For a long while, I maintained a very simple URL path for blog posts in the form of "/post/<primary key>". However, after studying the URLs of other blogs and websites in general, I saw that this wasn't very conventional, clear, or optimal for SEO. I figured the title of the post should be incorporated in some way in place of the primary key, and that the "/post/" segment was redundant in the context of a blog. It would be clearer using the publication date instead.
The new URL path structure I settled on was "/<year>/<month>/<slug>". Whilst the year and month could be obtained from the publication date field attributes, I wanted the slug to be created automatically from the title rather than being set by the user. So, I overrode the save method for the model subclass and used the "slugify" Django utility on the post title:
def save(self, *args, **kwargs):
self.slug = slugify(self.title)
super().save(*args, **kwargs)
Almost immediately, the edge case occurred to me where two posts published in the same year and month could have the same title, and thus the same slug, causing a URL collision. Sure, I could have reverted back to a manually-set slug and applied a unique=True validator, but that seemed like taking the easy way out.

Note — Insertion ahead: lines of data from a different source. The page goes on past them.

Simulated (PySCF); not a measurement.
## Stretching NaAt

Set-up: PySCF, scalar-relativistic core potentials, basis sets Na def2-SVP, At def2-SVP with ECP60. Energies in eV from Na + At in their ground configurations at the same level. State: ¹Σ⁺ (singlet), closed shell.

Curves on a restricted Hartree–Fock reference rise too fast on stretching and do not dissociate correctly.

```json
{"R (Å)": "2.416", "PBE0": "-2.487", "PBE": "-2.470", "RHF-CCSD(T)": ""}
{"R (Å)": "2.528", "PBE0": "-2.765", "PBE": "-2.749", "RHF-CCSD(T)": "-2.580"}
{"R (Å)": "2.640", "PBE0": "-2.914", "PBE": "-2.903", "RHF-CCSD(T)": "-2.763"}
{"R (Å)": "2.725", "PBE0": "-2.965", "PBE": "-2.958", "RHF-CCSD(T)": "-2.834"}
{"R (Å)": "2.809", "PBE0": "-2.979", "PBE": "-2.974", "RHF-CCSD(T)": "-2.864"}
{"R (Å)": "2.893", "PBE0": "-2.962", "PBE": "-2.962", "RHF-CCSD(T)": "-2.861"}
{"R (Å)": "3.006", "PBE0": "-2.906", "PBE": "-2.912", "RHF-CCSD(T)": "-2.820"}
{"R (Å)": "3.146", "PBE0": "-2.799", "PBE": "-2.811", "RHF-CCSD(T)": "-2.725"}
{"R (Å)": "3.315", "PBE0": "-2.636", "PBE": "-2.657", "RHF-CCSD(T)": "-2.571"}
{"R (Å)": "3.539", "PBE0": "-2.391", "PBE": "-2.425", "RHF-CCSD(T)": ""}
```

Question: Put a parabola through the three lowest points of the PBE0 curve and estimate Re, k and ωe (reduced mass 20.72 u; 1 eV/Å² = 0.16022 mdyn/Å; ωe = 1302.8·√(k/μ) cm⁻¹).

Instead, I added a while loop to the save method which would check for existing posts with the same publication year and month and slugified title. In the case of a conflict, the new post would have an incremented counter appended to its slug:
def save(self, *args, **kwargs):
original_slug = slugify(self.title)
unique_slug = original_slug
counter = 1
while Post.objects.filter(
slug=unique_slug,
pub_date__year=self.pub_date.year,
pub_date__month=self.pub_date.month,
).exists():
unique_slug = f"{original_slug}-{counter}"
counter += 1
self.slug = unique_slug
super().save(*args, **kwargs)
This was all well and good until the time came to actually write, save, edit and re-save posts. When re-saving an existing post without modifying the title, the save method would match it against all 3 queryset filters, and it would be assigned a new, incremented slug. If re-saved again, the original slug would be available and assigned, and so on.
Having considered my options, I decided to constrain slug creation to new posts and posts with modified titles. Additionally, slug creation was moved to its own method for separation of concerns:
def get_slug(self, title):
original_slug = slugify(title)
unique_slug = original_slug
counter = 1
while Post.objects.filter(
slug=unique_slug,
pub_date__year=self.pub_date.year,
pub_date__month=self.pub_date.month,
).exists():
unique_slug = f"{original_slug}-{counter}"
counter += 1
return unique_slug
def save(self, *args, **kwargs):
if not self.pk or (
self.pk and Post.objects.get(pk=self.pk).title != self.title
):
self.slug = self.get_slug(self.title)
super().save(*args, **kwargs)
The last, and perhaps most unlikely, edge case to consider was that the title may be non-empty, but cannot be slugified due to not having any alphanumeric characters. For instance, it could be a goofy title only made up of emojis.
In this case, the post will still need a highly-unique identifier, but also one that can be easily and automatically created, such as UUID (universally unique identifier). This is the final implementation:
def get_slug(self, title):
original_slug = slugify(title)
if not original_slug:
return str(uuid.uuid4())
unique_slug = original_slug
counter = 1
while Post.objects.filter(
slug=unique_slug,
pub_date__year=self.pub_date.year,
pub_date__month=self.pub_date.month,
).exists():
unique_slug = f"{original_slug}-{counter}"
counter += 1
return unique_slug
def save(self, *args, **kwargs):
if not self.pk or (
self.pk and Post.objects.get(pk=self.pk).title != self.title
):
self.slug = self.get_slug(self.title)
super().save(*args, **kwargs)